After a day of pressure from members of Congress, the Department of Veterans Affairs reversed course on Thursday and announced that it would pay veterans the full amount of benefits they are due under the Forever GI Bill.

On Wednesday, NBC News reported that VA officials privately told congressional staffers that they would not retroactively pay veterans whose checks were less than they were owed because of VA’s ongoing computer problems.

Members of Congress from both parties sharply criticized VA for this potential policy during a hearing on Thursday, and late in the afternoon, VA Secretary Robert Wilkie issued a statement saying that the student veterans would get their full monthly housing stipends in accordance with the Forever GI Bill.

“Although VA has encountered issues with implementing the Forever GI Bill on Congress’ timeline, we will work with lawmakers to ensure that — once VA is in a position to process education claims in accordance with the new law — each and every beneficiary will receive retroactively the exact benefits to which they are entitled under that law,” Wilkie said in his statement.

In the hearing before the House Veterans Affairs Committee, Paul Lawrence, who oversees the Veterans Benefits Administration, was questioned by lawmakers on whether VA would retroactively pay veterans rates determined by the Forever GI Bill once the law is fully implemented in spring 2020.

Lawrence had said that going back to inspect potentially hundreds of thousands of education claims could be a “tremendous amount of activity for no gain.”

Veteran’s Affairs Secretary Robert Wilkie speaks about the Trump administration’s ‘support for veterans’ in the Eisenhower Executive Office Building in Washington on Nov. 15, 2018.Jim Lo Scalzo / EPA

But Wilkie, his boss, later made it clear that position was changing.

VA has in some cases sent delayed or miscalculated GI Bill benefit payments over the past semester because of computer issues that came up when it tried to implement two sections of the Forever GI Bill involving housing calculations. The law, passed in July 2017, was supposed to take effect Aug. 1, 2018, but the VA announced Wednesday that it would delay the housing allowance changes until December 2019.

The agency said on Wednesday that it will not implement the Forever GI Bill’s housing allowance calculation until it has updated its computer systems, setting a deadline of Dec. 1, 2019. That is more than a year after the law came into effect.

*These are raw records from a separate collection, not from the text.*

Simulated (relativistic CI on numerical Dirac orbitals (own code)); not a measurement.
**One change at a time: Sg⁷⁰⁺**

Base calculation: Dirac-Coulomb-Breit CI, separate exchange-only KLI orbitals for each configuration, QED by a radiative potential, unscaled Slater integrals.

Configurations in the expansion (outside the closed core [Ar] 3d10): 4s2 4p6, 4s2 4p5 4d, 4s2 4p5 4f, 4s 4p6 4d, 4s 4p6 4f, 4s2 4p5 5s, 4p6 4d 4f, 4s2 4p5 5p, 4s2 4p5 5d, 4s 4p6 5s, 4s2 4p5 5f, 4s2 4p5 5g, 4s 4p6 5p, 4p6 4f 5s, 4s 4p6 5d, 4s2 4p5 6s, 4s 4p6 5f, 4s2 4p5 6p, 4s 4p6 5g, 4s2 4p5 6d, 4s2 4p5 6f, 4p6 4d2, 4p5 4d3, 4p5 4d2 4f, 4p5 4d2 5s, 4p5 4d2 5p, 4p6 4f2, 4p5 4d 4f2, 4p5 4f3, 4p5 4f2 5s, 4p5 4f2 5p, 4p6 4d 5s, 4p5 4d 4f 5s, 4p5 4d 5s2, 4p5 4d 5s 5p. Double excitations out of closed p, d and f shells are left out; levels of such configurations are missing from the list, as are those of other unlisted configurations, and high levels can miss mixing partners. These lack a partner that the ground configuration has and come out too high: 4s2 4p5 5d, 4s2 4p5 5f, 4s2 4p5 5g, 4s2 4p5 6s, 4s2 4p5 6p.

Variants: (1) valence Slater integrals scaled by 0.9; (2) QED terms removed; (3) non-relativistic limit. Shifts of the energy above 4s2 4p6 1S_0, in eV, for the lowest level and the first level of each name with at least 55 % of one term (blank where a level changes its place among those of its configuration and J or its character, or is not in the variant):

Wilkie’s statement Thursday means VA will go back through its education claims prior to December 2019 to ensure that all veterans are paid correctly. The secretary also clarified that all GI Bill recipients who had been impacted by delayed or incorrect payments in the past academic year would have their housing benefits “based on Forever GI Bill rates.”

“To clear up any confusion, I want to make clear that each and every post-9/11 GI Bill beneficiary will be made 100 percent whole — retroactively if need be — for their housing benefits for this academic year based on Forever GI Bill rates, not on post-9/11 GI Bill rates,” Wilkie said in his statement.

A House Committee of Veterans’ Affairs spokeswoman said in an emailed statement that the committee was pleased with Wilkie’s announcement.

“The Secretary’s new statement is unambiguous and we believe that VA has every intention to ensure that all student veterans are paid in full what they deserve in accordance with the law,” she said.